Community workshop celebrates King legacy


YOUNGSTOWN

A smile brightened Micah Smith’s face when she thought about the impact Dr. Martin Luther King Jr. had on her life.

“Martin Luther King taught me how to be nonviolent and choose love instead of hate,” the Youngstown Early College senior explained, adding that such a transformation has allowed her to still love those who may persecute her.

A desire to celebrate the life and legacy of the iconic civil-rights leader, minister and humanitarian brought Smith to Monday’s 32nd annual Community Workshop Celebrating the Life & Legacy of the Rev. Dr. Martin Luther King Jr. event at First Presbyterian Church, 201 Wick Ave., on the North Side.

Hosting the three-hour gathering, themed “Remembering What is Civil, Doing What is Right,” was the Martin Luther King Jr. Planning Committee of Mahoning County. The Rev. William Blake, director of Youngstown State University’s Office of Student Diversity, was moderator.

Alicia Reed, an Early College student, said she feels King’s legacy has left an imprint on the nonviolent protesters who demonstrated against the killing of black men in Ferguson, Mo., and New York City.

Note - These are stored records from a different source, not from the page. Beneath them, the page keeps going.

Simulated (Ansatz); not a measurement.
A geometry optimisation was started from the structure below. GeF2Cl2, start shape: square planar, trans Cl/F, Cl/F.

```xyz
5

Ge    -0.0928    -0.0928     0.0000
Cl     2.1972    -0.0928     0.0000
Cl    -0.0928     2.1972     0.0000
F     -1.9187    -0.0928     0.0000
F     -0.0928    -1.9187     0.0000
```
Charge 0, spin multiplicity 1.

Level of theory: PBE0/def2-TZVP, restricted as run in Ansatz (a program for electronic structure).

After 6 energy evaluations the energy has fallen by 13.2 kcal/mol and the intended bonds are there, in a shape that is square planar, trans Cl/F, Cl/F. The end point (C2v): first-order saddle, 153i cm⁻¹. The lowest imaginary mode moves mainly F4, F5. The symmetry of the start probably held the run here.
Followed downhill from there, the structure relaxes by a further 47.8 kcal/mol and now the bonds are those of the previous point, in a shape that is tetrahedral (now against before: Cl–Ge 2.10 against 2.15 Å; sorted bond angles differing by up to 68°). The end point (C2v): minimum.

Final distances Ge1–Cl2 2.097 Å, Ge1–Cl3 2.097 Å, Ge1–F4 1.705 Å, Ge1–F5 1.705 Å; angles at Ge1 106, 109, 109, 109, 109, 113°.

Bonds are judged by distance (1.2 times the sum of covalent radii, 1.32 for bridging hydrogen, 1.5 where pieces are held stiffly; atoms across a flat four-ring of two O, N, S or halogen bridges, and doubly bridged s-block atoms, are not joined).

“He has made me more involved in the community,” added Serena Chatman, a YSU political-science major who hopes to be an Ohio state senator.

Chatman, Reed and Smith also have been on Sojourn to the Past, a 10-day, five-state bus trip through the Deep South in which high-school students and adults learn about the civil-rights movement of the 1950s and ‘60s and apply those lessons to their lives.

Making up the workshop’s panel were Barbara Ewing, the Youngstown Business Incubator’s chief operating officer; Jaladah Aslam, the King committee’s co-convener; Holly Welch, Choffin Career & Technical Center’s curriculum supervisor; and Jerome Justice, an entrepreneur who also owns Villa Shoe Store in Liberty Township.

Many regions with a single, dominant industry tend to have fewer entrepreneurial opportunities, noted Ewing, who added that it’s important to support “nuts-and-bolts” start-up businesses in the Mahoning Valley.

Such ventures often contribute to their areas’ economic vitality, make it easier for some people to find jobs and bring added hope and a greater ability to correct certain social ills, she continued.

The most effective social-justice tool for changing unfair laws is the ballot, said Aslam, who called the low voter turnout for recent midterm elections “beyond pathetic.”

“We can protest police brutality, yet we won’t obtain an absentee ballot,” Aslam added, noting that voter turnout was high, however, among blacks for the 2008 and 2012 presidential elections.